NGA's Long on transparency, the workforce and the power of GEOINT

The first woman to head a major U.S. intelligence agency goes on the record about the highs and lows of the job.

CJCS Martin Dempsey visits Tish Long (September 3, 2014).

National Geospatial-Intelligence Agency Director Letitia Long, shown here with Chairman of the Joint Chiefs of Staff Martin Dempsey on Sept. 3, is retiring in October after three decades of intelligence work. (Photo: NGA)

National Geospatial-Intelligence Agency Director Letitia Long's voice was hurting, and she still had 50 minutes of intermittent public speaking to go.

The intelligence community, she said hoarsely, is "working to retain the best that we can, to keep them challenged [and] to keep morale up" -- all against the backdrop of government gridlock and public skepticism.

Her gravelly voice perhaps dramatized the moment, but the first woman to head a major U.S. intelligence agency stood out in more ways than one while sounding a familiar theme at a Sept. 18 panel discussion with her counterparts from the CIA, NSA and Defense Intelligence Agency. Clad in bright red and flanked by her male colleagues, Long told the cameras and the packed ballroom room that intelligence is by its nature an uncertain and never-ending business.

"We do our best to lay out the options, lay out the possibilities, what might occur, what could occur … but unambiguous warning would equal clairvoyance, which is not something we are," she said.

Short of clairvoyance, NGA has been using geospatial data to track the movements of Russian troops near the Ukrainian border, she added, touting the agency's work in a way that intelligence chiefs are often reluctant to because of the secrets of the craft.

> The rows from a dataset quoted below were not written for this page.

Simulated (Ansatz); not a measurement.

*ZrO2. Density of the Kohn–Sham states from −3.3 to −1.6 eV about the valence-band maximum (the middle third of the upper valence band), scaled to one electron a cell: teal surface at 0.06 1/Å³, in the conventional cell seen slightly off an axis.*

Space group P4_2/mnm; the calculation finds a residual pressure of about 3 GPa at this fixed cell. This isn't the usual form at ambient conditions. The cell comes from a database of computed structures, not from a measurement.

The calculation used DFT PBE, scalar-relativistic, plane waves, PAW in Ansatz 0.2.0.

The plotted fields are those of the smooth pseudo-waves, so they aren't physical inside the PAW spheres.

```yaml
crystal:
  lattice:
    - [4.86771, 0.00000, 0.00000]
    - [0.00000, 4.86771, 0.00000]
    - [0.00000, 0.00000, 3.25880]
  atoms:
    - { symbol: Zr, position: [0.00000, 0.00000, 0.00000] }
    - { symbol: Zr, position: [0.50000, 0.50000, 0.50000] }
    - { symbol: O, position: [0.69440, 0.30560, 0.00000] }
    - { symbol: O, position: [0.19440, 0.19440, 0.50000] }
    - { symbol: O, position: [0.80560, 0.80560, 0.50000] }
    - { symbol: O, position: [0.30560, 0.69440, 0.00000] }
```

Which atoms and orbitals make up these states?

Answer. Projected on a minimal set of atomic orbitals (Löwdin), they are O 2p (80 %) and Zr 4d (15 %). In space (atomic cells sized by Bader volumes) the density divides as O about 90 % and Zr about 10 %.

Long might be less recognizable to the American public than the CIA or NSA director who sat on either side of her, but her role in intelligence gathering is far out of proportion to name recognition. For more than four years, she has headed the agency responsible for harvesting intelligence from geospatial sources. Long's agency has come to the fore in the intelligence community's response to the leaks of classified information by former NSA contractor Edward Snowden and then-Pfc. Bradley Manning. Director of National Intelligence James Clapper said in April that because geospatial intelligence, or GEOINT, is the "most transparent of all of our intelligence endeavors," the IC will likely use it more in the post-Snowden era.

"We're a bit unique in that part of our mission set is unclassified," Long said in a recent interview with FCW. "Therefore, we can be more transparent. So that enables us to talk about what we do."

The agency lent its geospatial analytics to the humanitarian responses to the 2013 typhoon in the Philippines and to Hurricane Sandy in 2012. Because this work often taps unclassified satellite imagery, NGA can share its contributions with the public, going into more detail than the NSA and CIA chiefs ever do on operations.

Women and the IC

Long's Sept. 18 public appearance will be one of her last as NGA director – she will retire next month after a more than three-decade career in intelligence.

When asked to name the biggest regret of her tenure as NGA director, Long said the furloughs triggered by last year's government shutdown were "without a doubt the lowest point not only of my tenure as director [but of] my entire federal career." The furloughs constrained the IC's ability to do its job: DNI Clapper told the Senate last October that furloughs had affected about 70 percent of the civilian intelligence workforce.

As her tenure comes to a close, Long said she plans to take half a year or so to spend time with family and decompress, but her work with the IC is likely far from finished. If and when she gets involved again in intelligence issues, it will be to focus on "leader development as well as women in STEM [science, technology, engineering and mathematics]," she said.

As the first female head of a major U.S. intelligence agency, Long said she has cracked but not broken the glass ceiling. "We are not yet represented in the senior ranks across the intelligence community relative to our representation in the community," she said. But as she pointed out, there are other high-ranking female intelligence officials such as National Reconnaissance Office Director Betty Sapp and Deputy CIA Director Avril Haines.

Long said recruitment and flexible work policies are in place to encourage women to join the intelligence community. "I believe a number of women are in the positions they're in today because of previous leadership [and] because of some current leadership, namely Director of National Intelligence James Clapper, being focused on ensuring the same opportunities were available to women," she said.